Around the world, businesses of all kinds are facing disruptions as a result of greater competition, changing market demands and accelerated technological advances. In response to this threat, they are increasingly recognising the need to have a robust, customer-centric digital strategy. For many, the successful execution of such a strategy hinges on digital transformation – the integration of digital technology to enhance the customer experience, improve organisational performance and uncover new opportunities.
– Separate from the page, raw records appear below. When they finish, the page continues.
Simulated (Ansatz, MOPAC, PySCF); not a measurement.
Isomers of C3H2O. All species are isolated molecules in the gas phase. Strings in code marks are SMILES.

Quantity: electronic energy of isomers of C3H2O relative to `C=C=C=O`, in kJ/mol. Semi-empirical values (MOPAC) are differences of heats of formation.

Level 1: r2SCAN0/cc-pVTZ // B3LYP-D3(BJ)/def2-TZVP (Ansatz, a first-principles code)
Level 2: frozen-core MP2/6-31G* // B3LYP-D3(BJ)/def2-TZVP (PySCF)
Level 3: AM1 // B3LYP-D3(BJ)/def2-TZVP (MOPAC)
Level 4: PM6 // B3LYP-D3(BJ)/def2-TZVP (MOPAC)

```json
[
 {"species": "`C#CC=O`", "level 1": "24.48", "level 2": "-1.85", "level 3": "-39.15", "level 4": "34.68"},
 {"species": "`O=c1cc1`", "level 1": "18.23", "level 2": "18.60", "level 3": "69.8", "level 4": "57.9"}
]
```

“Our customers are the driving force behind our digital strategy,” said Alicia Aitken, who leads the transformation and change capability at ANZ, one of Australia’s leading banks and a Project Management Institute (PMI) partner. “Putting the customer at the heart of everything we do begins with understanding what our customers truly need and want, not just today, but tomorrow.”

Getting started
A digital transformation can encompass everything from redesigning the external user experience to updating IT systems, internal processes and technologies. In an interview for PMI’s podcast, Projectified with PMI, McKinsey & Company Senior Partner Anand Swaminathan stated this is an important journey for organisations, noting how it can “fundamentally change the way they will operate in the future to better serve their customers and better manage their employees and to really drive their organisation into a more effective and successful organisation in the future”.

Unsurprisingly, a recent survey by Forbes Insights and Hitachi confirmed that digital transformation is the top strategic priority for half of all top management. According to Accenture’s Digital Transformation in the Age of the Customer report, improving the overall customer experience is a top priority for companies and a main driver behind their digital transformation ambitions. This shows a growing awareness that customer experience is critical to an organisation achieving its ongoing strategy.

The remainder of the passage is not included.